My defamation lawsuit against the LA Times, Tronc, editorial page editor Nick Goldberg, ombudsman Deidre Edgar and (since fired) publisher Austin Beutner resumes at 9 am on Wednesday, June 21st in LA Superior Court.
My struggle began when Times fired me in 2015 as their cartoonist two years ago and falsely accused me of lying in an opinion blog. Even though there was no evidence that I had lied, and what evidence there was backed me up, they worked hard to try to destroy my reputation. As we came to learn as the result of my lawsuit, they did this as a favor to LAPD Police Chief Charlie Beck, whom I had mocked in my cartoons. (The Times still has never admitted to its readers that Beck and Beutner orchestrated these events at a secret closed-door meeting.)
At the time, the LAPPL police union owned a large amount of stock in the parent company of the Times.
Knowing that they behaved contrary to basic rules of journalistic ethics and in violation of a number of laws, Times lawyers have deployed a variety of sleazy stalling tactics to try to make my case go away.
1. They filed an anti-SLAPP motion against me. Anti-SLAPP motions were designed to protect poor individuals from big corporations out to suppress their free speech, but Tronc – a $500 million company – is using one against me, their former $300/week cartoonist.
If they prevail, the Times told the court they want me to pay at least $300,000 for their legal fees!
2. They invoked an obscure statute that discriminates against out-of-state plaintiffs, asking the judge to make me pay (by posting 100% bond in advance) the $300,000 in order for the case to proceed so they could collect if they win anti-SLAPP.
The judge knocked it down to $75,000, which is still outrageous since I can’t even have my case heard before I post it. Fortunately, hundreds of people contributed to my GoFundMe campaign, and I posted the $75,000 on time, allowing the case to move forward. The Times is no doubt disappointed that their efforts to bankrupt me have not yet succeeded.
3. The Times’ anti-SLAPP motion violated court rules limiting the length of such documents to 15 pages. Theirs was 27.5 pages. Did the Times lawyer do this on purpose to rack up more legal fees that I might have to pay if I lose anti-SLAPP? It’s hard to believe that a high-powered lawyer like her made such a rookie error.
Lawyers told me they expected the judge to throw out the Times’ anti-SLAPP on the page count technicality; instead, she scheduled a do-over. This time, the judge ordered, both sides must limit their motions to 20 pages, no footnotes allowed. The first of those new motions will be considered June 21st.

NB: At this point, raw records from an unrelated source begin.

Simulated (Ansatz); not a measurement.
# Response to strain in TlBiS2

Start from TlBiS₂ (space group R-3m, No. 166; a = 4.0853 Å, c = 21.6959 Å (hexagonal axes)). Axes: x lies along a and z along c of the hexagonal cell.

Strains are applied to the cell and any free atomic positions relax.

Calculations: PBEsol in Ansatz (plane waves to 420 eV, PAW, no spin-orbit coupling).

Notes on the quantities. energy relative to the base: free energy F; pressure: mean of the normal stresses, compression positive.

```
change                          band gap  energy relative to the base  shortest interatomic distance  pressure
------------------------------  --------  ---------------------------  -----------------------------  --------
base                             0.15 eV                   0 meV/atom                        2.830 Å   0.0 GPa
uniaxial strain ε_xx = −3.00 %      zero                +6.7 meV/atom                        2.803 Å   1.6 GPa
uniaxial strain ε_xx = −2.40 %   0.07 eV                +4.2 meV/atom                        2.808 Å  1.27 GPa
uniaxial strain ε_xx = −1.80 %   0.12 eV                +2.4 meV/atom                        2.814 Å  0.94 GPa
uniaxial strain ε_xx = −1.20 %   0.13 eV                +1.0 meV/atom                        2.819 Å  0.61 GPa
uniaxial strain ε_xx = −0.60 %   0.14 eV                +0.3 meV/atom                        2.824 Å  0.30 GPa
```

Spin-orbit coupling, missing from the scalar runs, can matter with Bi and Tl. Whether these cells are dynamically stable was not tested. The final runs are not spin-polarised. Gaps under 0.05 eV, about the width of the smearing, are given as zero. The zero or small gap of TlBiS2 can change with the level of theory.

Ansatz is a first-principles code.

4. The Times has refiled their second anti-SLAPP. It’s 20 pages, but with footnotes. Also, they use quotes from our response to their first anti-SLAPP, which they only get to do because they violated court rules in the first place. At a certain point, you have to wonder whether they’re doing this on purpose.
We now have a new judge. The previous one retired recently.
Based on statutes and case law, however, my attorneys and I believe we will prevail on anti-SLAPP and the case itself.
1. There will be three anti-SLAPP hearings: June 21, June 28 and July 6.
2. The judge will issue his ruling.
3. If we win, the Times will no doubt appeal to the Court of Appeals, incurring more fees I might have to pay. If they win, we will appeal.
4. The Court of Appeals will issue its ruling. If we win, we will file a “SLAPP back” motion requesting to be awarded our attorneys’ fees.
If we lose, the case is over and the Times will be awarded hundreds of thousands of dollars. I will have to pay it, which I cannot. So I will go bankrupt.
5. If we win anti-SLAPP, THEN the case actually begins.
6. We would begin “discovery.” We can subpoena materials from the Times and depose them under oath, and vice versa. Unless sealed by a judge, the materials become public records under California law. I’m sure there are many interesting communications to be found.
7. A trial would be scheduled
8. Appeals to the Court of Appeals, California Supreme Court and US Supreme Court are theoretically possible.
These events would be disrupted in the event that the Times accepts a guilty verdict or there were to be a settlement (which, for me, would necessarily have to be public). To date, the Times has not approached us to discuss anything.
Thank you so much for your awesome support and interest in my case!